Sheffield Wednesday 0 Leeds United 2: Old-fashioned No 9 values make the difference in derby of tight margins — Yorkshire Post 8/3/24
Proper centre-forwards might be going out of fashion but they will always be able to win you games of football.
By Stuart Rayner
There was little to choose between relegation-threatened
Sheffield Wednesday and promotion-chasing Leeds United on a nippy night at
Hillsborough until the visiting No 9, Patrick Bamford, showed a moment of quick
thinking and anticipation which all the best exponents of the dying art have.
Both have played there this season but neither Georginio
Rutter, whose game has blossomed since he stopped leading the line and dropped
into the hole, nor the diminutive Willy Gnonto are 24-carat No 9s but they
showed some of the skills associated with what used to be football's most
glamorous shirt to book Leeds' return to the Championship's automatic promotion
places – at least for a few hours.
For 49 minutes it was a cagey and quite laboured Yorkshire
derby but centre-forwards only need a second and a yard, and Bamford took both
to break the deadlock on the stroke of half-time and from there the gap in the
actual table, as opposed to the form table became more evident, if nowhere near
as pronounced as the former would suggest.
If 2-0 was probably a fair reflection, it took a good bit of
centre-back thinking by Ethan Ampadu to secure it as the Owls’ No 9, Michael
Smith, threatened to find the net.
Leeds had largely to be looking to play over the Owls' back
three and get Bamford in behind but although they were finding him, the
defenders were able to catch him up before he could do anything of note.
Real centre-forwards, though, are quickest over a yard.
Brighter of mind as well as pink shirt, that is how much
Bamford got on Akin Famewo when Junior Firpo put a lovely ball in to the far
post, where the Leeds man tapped in from very close range.

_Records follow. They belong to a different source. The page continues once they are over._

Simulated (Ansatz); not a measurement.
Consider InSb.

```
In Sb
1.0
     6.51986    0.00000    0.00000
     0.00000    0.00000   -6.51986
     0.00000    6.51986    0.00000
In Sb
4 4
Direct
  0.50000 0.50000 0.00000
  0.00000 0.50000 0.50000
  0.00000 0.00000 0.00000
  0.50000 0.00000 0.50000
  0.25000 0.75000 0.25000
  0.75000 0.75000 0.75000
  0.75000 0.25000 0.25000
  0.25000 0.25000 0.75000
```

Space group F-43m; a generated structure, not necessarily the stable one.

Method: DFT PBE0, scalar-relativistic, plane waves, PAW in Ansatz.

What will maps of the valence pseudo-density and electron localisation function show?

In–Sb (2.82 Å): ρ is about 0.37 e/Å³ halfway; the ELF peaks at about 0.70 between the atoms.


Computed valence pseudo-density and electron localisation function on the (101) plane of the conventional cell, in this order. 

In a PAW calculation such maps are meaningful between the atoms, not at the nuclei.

The Owls had been marginally the better side until then –
certainly for the first 35 minutes – showing flickers on the counter-attack
even if they also played without much of the intensity their manager, Danny
Rohl, loves to preach.
It took 18 minutes for the first save of note, but Illan
Meslier made a good one, getting a hand to Djeidi Gassama's shot. When the
corner was played to him, Liam Palmer shot over.
Twice in succession Wednesday attacks ran into Ampadu, the
first when Anthony Musaba was set free after Firpo gave the ball up, the second
when Pol Valentin accelerate into a dribble, only to hit a Welsh roadblock.
Ike Ugbo was doing a good job of winning the ball high up
but when Musaba put the ball over, recalled right-back Archie Gray stopped
Marvin Johnson getting on the end of it.
Late in a first half extended by Joe Rodon's head injury –
he could have done without stooping into Ugbo's high boot in the second period
– Leeds began to find chinks in the armour for the first time.
Gnonto, preferred to Dan James, cut inside only for multiple
deflections to take all sting out of his effort. Rutter's lob was saved and
Johnson blocked the follow-up.
Rutter headed over at a corner won by excellent build-up
play between Gnonto and Gray.
Still it was a surprise when Bamford broke the deadlock but
whether it was that Daniel Farke's half-time words, Leeds looked more energised
after the break.
Rutter took the ball with his back to goal after 49 minutes
and James Beadle did well to make a low save as he span and shot through legs.
Bambo Diaby had to intervene when the striker turned and
sped past Barry Bannan.
Then the man whose game has gone up several notches since
dropping into the hole behind a targetman found himself in his old position
with his back to goal, from where he won a fight ball and turned it around the
corner to Gnonto, who finished with the calm precision of a cold-eyed
goalscorer.
With 58 minutes gone it looked game over and Wednesday's
refusal to accept that, as well as their change of formation, only left them
more vulnerable to Leeds' deadly counter-attacks.
Beadle made a good save one-on-one with Summerville after
Diaby had unwisely tried to take the ball bast Rutter deep in his own half and
Gnotno threaded a lovely pass.
But Smith thought he had scored when Meslier spilt Gassama's
shot, only for Ampadu to see the danger and get back onto the line to clear.
Leeds (perfectly legitimately) staggering late substitutes
to stop Wednesday building momentum was a nod to how hard they had been pushed,
although one of them, Connor Roberts, was a whisker away from giving the
scoreline a glossier look in stoppage time.
It was a 2-0 win of small margins, and Leeds had the
old-fashioned attacking values to exploit them.